Equally derivative is the groom’s mother, Georgette, played by Jayne Muirhead. Drunk from the first moment we see her, she’s all St. John and Bellevue hair. In the Broadway version, she would be played by the amazingly talented Christine Baranski from The Good Wife. Her best moment is a funny and somewhat poignant song about her blatant attempt to ensure that she is always the center of her son’s attention and affection. In “Where Did I Go Wrong?” she sings about all she did to keep him, going so far as to try to turn her son gay by taking him to musicals as a boy. Anecdotal evidence might support that methodology, but still, that’s a bit much.

The appearance of the bride’s ex-boyfriend Marty on the wedding day gives us the title song and the best number in the show, “It Shoulda Been You.” Beloved by the bride’s family, Marty comes in to stop the wedding. They tell him it should be him their daughter is marrying, not the Gentile who “speaks Yiddish like he learned it from a nun.” Those of us who have been the family favorite but didn’t get the girl (or boy) can all relate.

The audience sees the show through the eyes of the bride’s sister Jenny, played by Kat Ramsburg. Ramsburg has a big, clear, expressive voice that takes her from a Disney princess-like “I Never Wanted This” to the bluesy, ballsy “Jenny’s Blues,” that is her “When You’re Good to Mama” moment. She is perfectly cast for the sister who plans the wedding but is doubtful of her chance to have her own.

It Shoulda Been You is a still a new work in development, so there is still opportunity to turn down the “oy”s to a more respectable level before it moves on to other theatres, as it will likely do. This show does tackle some tricky, contemporary themes that would, in my view, be more impactful if the characters were a bit more real.

An Oscar-Worthy Odd Couple at The Village Theatre (Review)

Charles Leggett (Oscar Madison) and Chris Ensweiler (Felix Unger). Photo by Jay Koh. Property of Village Theatre.

After Snowpocalypse postponed opening night, I went to see Neil Simon’s The Odd Couple at Issaquah’s Village Theatre (tickets now through February 26 at the Gaudette Theatre in Issaquah and March 2–25 at the Everett Performing Arts Center). Until now, my exposure to the Odd Couple franchise was limited to the TV show from the early ’70s, and, as someone who is sort of, um, tidy, I always identified with Felix. But at this production, I found myself surprisingly identifying with Oscar. Or at the very least I was Oscar-curious.

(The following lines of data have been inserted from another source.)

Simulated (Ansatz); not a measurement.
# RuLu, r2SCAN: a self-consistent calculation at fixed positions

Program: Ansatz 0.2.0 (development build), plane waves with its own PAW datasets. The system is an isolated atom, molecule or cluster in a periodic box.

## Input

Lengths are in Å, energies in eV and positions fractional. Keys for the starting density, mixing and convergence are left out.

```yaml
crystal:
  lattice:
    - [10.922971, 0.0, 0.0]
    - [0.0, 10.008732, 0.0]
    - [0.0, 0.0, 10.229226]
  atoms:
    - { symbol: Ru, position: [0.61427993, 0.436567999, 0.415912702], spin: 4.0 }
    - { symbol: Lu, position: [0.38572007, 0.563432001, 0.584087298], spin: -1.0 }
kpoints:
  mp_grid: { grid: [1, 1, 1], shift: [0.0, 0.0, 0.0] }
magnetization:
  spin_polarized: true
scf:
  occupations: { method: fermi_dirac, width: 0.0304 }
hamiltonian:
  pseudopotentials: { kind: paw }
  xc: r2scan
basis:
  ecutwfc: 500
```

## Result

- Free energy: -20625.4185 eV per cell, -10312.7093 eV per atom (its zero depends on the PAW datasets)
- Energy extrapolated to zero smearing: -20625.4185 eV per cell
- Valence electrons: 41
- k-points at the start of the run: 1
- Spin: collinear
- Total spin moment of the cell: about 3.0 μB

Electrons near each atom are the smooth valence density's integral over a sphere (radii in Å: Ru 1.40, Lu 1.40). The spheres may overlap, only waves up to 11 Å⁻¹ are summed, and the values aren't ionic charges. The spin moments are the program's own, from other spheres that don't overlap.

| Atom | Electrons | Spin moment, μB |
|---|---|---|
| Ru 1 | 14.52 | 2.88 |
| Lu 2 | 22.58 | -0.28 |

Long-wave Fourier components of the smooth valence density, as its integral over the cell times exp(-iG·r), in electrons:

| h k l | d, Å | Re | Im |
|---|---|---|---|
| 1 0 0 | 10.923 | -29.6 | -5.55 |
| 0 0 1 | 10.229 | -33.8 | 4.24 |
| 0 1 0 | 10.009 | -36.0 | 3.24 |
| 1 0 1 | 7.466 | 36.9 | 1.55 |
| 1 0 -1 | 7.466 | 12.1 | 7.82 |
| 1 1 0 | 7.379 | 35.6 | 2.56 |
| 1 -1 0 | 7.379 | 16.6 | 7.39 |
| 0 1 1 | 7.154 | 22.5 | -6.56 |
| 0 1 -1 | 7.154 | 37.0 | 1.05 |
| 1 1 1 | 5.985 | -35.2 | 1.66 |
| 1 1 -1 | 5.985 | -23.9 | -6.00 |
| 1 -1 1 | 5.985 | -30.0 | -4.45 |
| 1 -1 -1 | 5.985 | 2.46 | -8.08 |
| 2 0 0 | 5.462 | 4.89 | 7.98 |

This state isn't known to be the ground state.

Directed by Seattle theatre vet Jeff Steitzer, this play is all about timing. As sportswriter Oscar Madison, Charles Leggett is masterful about delivering his lines with a dry, perfectly-timed style that showed he could be the character and at the same time get out of the character’s way.  Part of the enduring nature of this play–which premiered in 1965 and has been in production ever since–is the brilliance of the writing.  The cast as a whole trusted this and resisted the temptation to make bits bigger or jokier. They played it straight and didn’t try to overdeliver the comedy. With a play this tested, it was a wise choice.

So why did I find myself in Oscar this time?  I think because of Leggett’s decision to make Oscar more than a mere caricature.  It’s also a testament to his skill as an actor.  For example, when Felix complains that he strained his throat while humming to clear his ears, Oscar’s cutting “Why don’t you leave yourself alone?” is both mocking, and delivered by Leggett, oddly caring.  Leggett’s Oscar centered around the idea that the people we love can drive us crazy, but we still love them.  That conflict came through in his performance and resonated.  With me anyway.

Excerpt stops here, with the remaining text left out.